Emigration increases from eurozone fringe
BRUSSELS - Migrant workers who flocked to Western Europe before the economic crisis are choosing to return home to countries that are growing economically, the Organisation for Economic Cooperation and Development (OECD) said on Wednesday.
An increasing number of migrants are leaving some of the eurozone countries worst-hit by the debt crisis, the OECD said.
Ireland, which once was a magnet for Eastern European workers, has seen one of the most dramatic reversals in migration, with roughly 34,000 people leaving in 2010 and the same number in 2011 - equivalent to 1 percent of its population.
"There has been very important re-flow into Poland," OECD Secretary-General Angel Gurria told reporters. In particular, there had been flows of migrants back into Turkey "because they're growing".
The Paris-based club of industrialised countries said that permanent migration into European members of the OECD had fallen 3 percent in 2010 from the previous year, and that intra-European migration had also declined due to the economic crisis.
Spain saw a net emigration of 50,000 people in 2011. Gurria said that a main factor altering Spain's migration was the change in growth industries after the collapse of the real estate sector.
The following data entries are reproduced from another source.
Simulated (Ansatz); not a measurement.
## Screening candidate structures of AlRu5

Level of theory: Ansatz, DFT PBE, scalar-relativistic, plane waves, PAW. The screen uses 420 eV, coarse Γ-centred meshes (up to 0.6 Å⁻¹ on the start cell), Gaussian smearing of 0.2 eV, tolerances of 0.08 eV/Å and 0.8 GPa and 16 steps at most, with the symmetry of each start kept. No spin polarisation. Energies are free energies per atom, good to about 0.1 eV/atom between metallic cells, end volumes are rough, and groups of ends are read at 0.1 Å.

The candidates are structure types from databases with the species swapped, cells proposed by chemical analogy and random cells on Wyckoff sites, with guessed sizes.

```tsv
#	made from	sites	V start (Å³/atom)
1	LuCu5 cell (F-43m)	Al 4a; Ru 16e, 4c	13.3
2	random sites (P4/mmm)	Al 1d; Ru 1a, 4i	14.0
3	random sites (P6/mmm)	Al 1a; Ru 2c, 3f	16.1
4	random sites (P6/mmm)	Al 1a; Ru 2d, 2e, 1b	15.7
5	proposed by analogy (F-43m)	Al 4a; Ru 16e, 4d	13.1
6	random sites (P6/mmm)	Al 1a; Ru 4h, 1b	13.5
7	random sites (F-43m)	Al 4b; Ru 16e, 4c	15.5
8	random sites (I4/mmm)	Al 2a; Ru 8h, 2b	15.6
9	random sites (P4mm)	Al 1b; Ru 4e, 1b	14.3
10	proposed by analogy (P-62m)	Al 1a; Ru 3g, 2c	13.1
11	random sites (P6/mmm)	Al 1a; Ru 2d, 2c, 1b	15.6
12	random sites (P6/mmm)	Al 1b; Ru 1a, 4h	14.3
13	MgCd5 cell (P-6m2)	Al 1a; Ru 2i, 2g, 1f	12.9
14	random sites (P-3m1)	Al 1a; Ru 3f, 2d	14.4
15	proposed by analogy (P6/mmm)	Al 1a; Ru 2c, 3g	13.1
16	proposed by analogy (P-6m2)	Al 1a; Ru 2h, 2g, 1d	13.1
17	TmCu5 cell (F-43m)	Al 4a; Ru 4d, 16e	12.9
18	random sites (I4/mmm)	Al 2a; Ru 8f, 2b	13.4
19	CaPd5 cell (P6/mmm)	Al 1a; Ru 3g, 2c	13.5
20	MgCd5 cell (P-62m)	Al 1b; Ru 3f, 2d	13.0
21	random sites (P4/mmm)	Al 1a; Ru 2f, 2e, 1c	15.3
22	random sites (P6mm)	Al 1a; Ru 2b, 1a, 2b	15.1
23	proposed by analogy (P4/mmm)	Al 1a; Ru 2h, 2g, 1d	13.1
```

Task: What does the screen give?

"Now Spain is moving into a more diversified economy...and requires different types of skills," he said. "You have millions of people unemployed and companies seeking for certain types of skills that they cannot match, because you no longer need to build houses or apartments."
Over the past decade new immigrants accounted for 70 percent of the increase in the labour force in Europe, but the reduction in migration reflects a worldwide trend, the OECD said. Overall permanent migration into OECD countries in 2010 fell by about 2.5 percent from the previous year to 4.1 million people.